Rust: PDFs — Basic Text Layout
In the last article we created a two-page PDF in which each page contained only a short Chinese and a Vietnamese sentence. In this article, we look at some basic text layout: how to fit a line of text within a given page width, and how many lines can fit within a given page height. We then create a simple PDF document with more than 70 pages of only Vietnamese text, using only a single font program and font size.
🦀 Index of the Complete Series.
![]() |
|---|
| Rust: PDFs — Basic Text Layout |
🚀 The code for this post is in the following GitHub repository: pdf_02.
⓵ Limitations—We focus on basic text layout. To keep the task simple, we limit the scope of this article to:
- Using only one font program and one font size for the entire document.
- The text contains only a single language — in this case, Vietnamese.
-
Punctuation marks and brackets are treated as part of the immediate “words.”
(In Vietnamese, sequences of letters separated by spaces are morphemes rather than words.)
To further clarify this limitation, consider the note above
(In Vietnamese, ... words.).(In,Vietnamese,, andwords.)are each treated as single units for width calculation. - PDF paragraphs are not right-justified; they are right-ragged.
Although the text contains natural headers, we treat them simply as normal paragraphs.
⓶ Objective—We aim to understand the following essentials of text layout:
- Given a page width in PostScript points, a font program, and a font size, how to break paragraphs into lines that fit the page width.

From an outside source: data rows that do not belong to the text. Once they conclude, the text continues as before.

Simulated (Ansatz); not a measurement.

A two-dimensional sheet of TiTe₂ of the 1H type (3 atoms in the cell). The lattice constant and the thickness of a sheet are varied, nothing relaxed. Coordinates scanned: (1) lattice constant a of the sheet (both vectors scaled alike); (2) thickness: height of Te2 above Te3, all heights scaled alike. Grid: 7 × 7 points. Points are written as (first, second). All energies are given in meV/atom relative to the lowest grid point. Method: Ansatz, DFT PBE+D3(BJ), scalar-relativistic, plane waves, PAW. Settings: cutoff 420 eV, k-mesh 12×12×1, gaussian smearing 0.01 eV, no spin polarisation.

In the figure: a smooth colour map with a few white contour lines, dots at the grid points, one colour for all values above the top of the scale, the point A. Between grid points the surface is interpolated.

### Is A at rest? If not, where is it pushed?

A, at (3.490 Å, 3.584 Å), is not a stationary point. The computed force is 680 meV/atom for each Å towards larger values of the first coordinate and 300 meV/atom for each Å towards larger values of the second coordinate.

- Then, given the page height (also in PostScript points), how many of those lines can be written to the page.
● Break each input text paragraph into individual tokens based on spaces.
● Shape each token and calculate its width using the current font program and
font size. Store each (token, PostScript width) pair in a vector.
● Iterate through the token–width vector and build lines according to the page width.
This implementation is very rudimentary. Text layout, especially line breaking, has a long and well-established foundation. Among many approaches, one of the most well-known is the Knuth–Plass line-breaking algorithm.
The link for Breaking Paragraphs into Lines, the original paper by Knuth and Plass http://www.eprg.org/G53DOC/pdfs/knuth-plass-breaking.pdf, as quoted by Wikipedia, no longer works. After some searching, I was able to locate a copy and took the liberty of uploading it to my own Google Drive, since it is a publicly available document.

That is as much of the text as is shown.